I love good shortbread cookies because they are buttery, not too sweet, a little salty and easy to make. One basic recipe:
2 Cups of flour
2 sticks of unsalted butter
1/2 cup of sugar
1/2 teaspoon of vanilla
1/2 teaspoon of salt
- Chop each stick of butter into small pieces (about 8 1 tbsps. pieces per stick)
- Add everything but the flour
- Cream ingredients (blend at high speed)
- Add and mix flour(set blender to low speed before adding flour)
- Drop dough onto a long sheet of plastic wrap.

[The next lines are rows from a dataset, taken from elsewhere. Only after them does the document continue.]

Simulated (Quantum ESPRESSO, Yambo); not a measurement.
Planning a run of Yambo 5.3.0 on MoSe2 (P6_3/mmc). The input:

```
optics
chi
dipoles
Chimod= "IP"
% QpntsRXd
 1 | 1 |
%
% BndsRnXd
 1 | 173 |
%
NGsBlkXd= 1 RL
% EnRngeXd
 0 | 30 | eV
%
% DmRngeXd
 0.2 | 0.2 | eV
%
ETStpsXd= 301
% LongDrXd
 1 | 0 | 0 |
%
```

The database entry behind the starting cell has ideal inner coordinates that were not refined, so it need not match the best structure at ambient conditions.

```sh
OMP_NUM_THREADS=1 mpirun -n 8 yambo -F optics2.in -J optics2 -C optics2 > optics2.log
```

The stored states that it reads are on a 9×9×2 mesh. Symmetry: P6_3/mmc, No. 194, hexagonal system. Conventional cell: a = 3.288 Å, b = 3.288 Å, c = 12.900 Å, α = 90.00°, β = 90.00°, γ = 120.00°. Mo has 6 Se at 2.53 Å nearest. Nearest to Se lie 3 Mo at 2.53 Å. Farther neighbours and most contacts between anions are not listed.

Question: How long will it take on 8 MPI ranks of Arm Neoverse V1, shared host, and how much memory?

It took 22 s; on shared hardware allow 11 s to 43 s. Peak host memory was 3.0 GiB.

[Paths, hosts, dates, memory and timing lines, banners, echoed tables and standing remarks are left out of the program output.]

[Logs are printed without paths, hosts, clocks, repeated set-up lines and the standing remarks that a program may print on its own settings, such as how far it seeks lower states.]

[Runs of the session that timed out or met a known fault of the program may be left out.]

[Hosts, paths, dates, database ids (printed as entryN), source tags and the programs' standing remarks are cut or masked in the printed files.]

- Trim into a log shape cutting and shifting pieces as necessary
- Wrap the dough in the plastic wrap and roll on a flat surface until you have a log about 3
" inches in diameter. - Use a knife to cut 1/2 inch sections
- Place on a baking sheet and shape into rough disks
- Bake at 325 for 12-14 minutes
Starting with this basis, I began researching how to adapt it to include some of my favorite things: Cocoa (not too sweet and a bit salty), cherries and walnuts. Skipping several weeks of experimentation, here is the final version:
Cocoa, Cherry Walnut Shortbreads
2 sticks of unsalted butter
1 cup of sugar
1 1/4 to 1 1/2 tsp of salt
6 tablespoons of Hershey's Cocoa (if using some other cocoa use enough to make 3 servings)
1/4 to 1/2 tsp of cinnamon
1 1/2 tsp of vanilla
1/3 to 1/2 cup of water (depends on a few things discussed below)
2 cups of flour
8 oz of dried tart cherries
1/2 cup of walnuts (opt)
1/2 cup of golden raisins (opt)
The cherries can be prepared several ways:
- Use them as is (dry). This will make them tougher in the cookie.
- Rehydrate them: Heat to a simmer in a small pot for about 30 minutes using just enough water to float the cherries and keep them from burning. If you do this, save the resulting juice and use this in place of the water required for the recipe.
- As per option 2 except add 1 tsp of butter and your cinnamon for the recipe here instead.
Using rehydrated cherries will reduce the amount of water/juice required by 1/8th to 1/4 cup.
Likewise the walnuts can be used several ways:
- 1. Use large pieces that you drop onto the cookies.
- Grind into smaller pieces that can be sprinkled or just mixed into the cookie dough.
- Fine grind into an almost flour that you mix into the dough (but this will require adding a bit more water - think about 1-2 tbsps.
Next:
- Mix all ingredients except for the water, flour, cherries, nuts and raisins in a bowl (exclude cinnamon if you are using option 3 for the cherries).
- Cream the mixture (mix at high speed).
- Slow mixer to low speed and add flour.
- Slowly add water (or juice from cooking the cherries, and if using rehydrated cherries, use no more than 1/4 cup of the juice) until the flour is absorbed and you get a nice evenly textured dough.
- If using option 2 or 3 for the walnuts, mix them in now.
- Lastly add cherries (if they have been rehydrated, cool them down first) and let them blend for only a few seconds. If you rehydrated them you may need to add a bit of flour to the mix and the retained juices will spread into the batter as you mix them in.
- Use plastic wrap, and bake per regular shortbreads (14-15 minutes).
- If the dough is a bit runny (typically from adding warm cherries to the dough). Place the dough in the refrigerator until it firms up (about 30 minutes). If that doesn't work, add a bit of flour.
Notes
- We need to add the water/juice because of the cocoa. It steals the absorptive ability of the butter. Also fine ground nuts have the same affect.
- You can replace apricots for the cherries (think a sacher torte cookie) and continuing that thought...
- Consider a cream cheese style topping:
Cream Cheese Topping
8 oz of cream cheese
1/2 stick of unsalted butter
1/2 teaspoon of vanilla
1 cup of raw sugar
1/2 tsp of salt
Place ingredients in mixing bowl. Cream until smooth and thoroughly blended.